Analyze your SQL statements with SQL Query Analyzer to maximize query efficiency

The SQL Query Analyzer is a great tool for determining the efficiency of your queries, and if your tables are indexed properly. The most useful feature is the option to display the 'Estimated Execution Plan' and 'Show Execution Plan' . The Estimated Execution Plan tool will perform the analysis of the execution plan of your query without executing it. Once you are done fine tuning you can use the Show Execution Plan tool to give you the actual plan that it is using. These two tools can be found in the Query menu. Another great feature of Query Analyzer is the ability to manage all indexes for your database. Found under the 'Tools' menu you can click on 'Manage Indexes' and here you can select which table's indexes you wish to administer.

Aside from the execution plan analyzer the Query Analyzer can also display various performance-related information when tuning queries. The options that you can set are listed below:

SET SHOWPLAN_TEXT ON: Returns estimated (not actual, as the query is not run) detailed information on how the query will run.

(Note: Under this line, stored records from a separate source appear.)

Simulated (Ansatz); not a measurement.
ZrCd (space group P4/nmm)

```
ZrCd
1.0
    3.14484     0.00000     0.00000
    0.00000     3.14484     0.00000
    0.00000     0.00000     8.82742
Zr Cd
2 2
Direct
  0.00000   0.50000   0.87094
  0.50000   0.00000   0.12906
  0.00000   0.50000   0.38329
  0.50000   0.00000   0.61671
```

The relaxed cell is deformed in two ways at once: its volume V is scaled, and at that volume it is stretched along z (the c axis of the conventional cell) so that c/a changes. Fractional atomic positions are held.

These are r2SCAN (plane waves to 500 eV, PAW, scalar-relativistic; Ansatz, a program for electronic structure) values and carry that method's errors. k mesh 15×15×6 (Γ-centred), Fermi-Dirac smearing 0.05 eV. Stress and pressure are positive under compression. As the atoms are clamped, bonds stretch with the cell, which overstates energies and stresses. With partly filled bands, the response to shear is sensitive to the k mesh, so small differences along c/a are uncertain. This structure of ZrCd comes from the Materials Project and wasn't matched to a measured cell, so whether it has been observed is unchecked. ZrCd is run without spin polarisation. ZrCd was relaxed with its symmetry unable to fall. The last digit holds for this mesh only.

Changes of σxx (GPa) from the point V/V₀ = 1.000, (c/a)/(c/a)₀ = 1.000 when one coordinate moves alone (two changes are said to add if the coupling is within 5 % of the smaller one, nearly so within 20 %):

SET SHOWPLAN_ALL ON: Returns estimated detailed information on how the query will run, plus additional information, such as the estimated number of rows, I/O, CPU, and the average size of a the query.

SET STATISTICS IO ON: Shows the number of scans, logical reads, and physical reads performed during the query. Returns actual data based on a query that has run.

SET STATISTICS TIME ON: Shows the amount of time (in milliseconds) needed to parse, compile, and execute a query. Returns actual data based on a query that has run.

SET STATISTICS PROFILE ON: Shows a recordset that represents a profile of the query execution. Returns actual data based on a query that has run.

Know when and how to use indexes on tables

Indexes should be considered on all columns frequently used by WHERE, ORDER BY, GROUP BY, TOP, DISTINCT clauses, and in the MIN() and MAX() functions. However, too many indexes can be as bad as too few. Understanding how indexes are used by the engine is crucial.

There are two type of indexes: clustered and non-clustered. A clustered index forces the rows to be stored in an ordered fashion. This makes for quick data retrieval but more costly on inserting. A non-clustered index is less effective but still very useful. It is best for queries that return few rows (including just one) and where the index has good selectivity (at least 95%). Non-clustered indexes are stored separately from the table.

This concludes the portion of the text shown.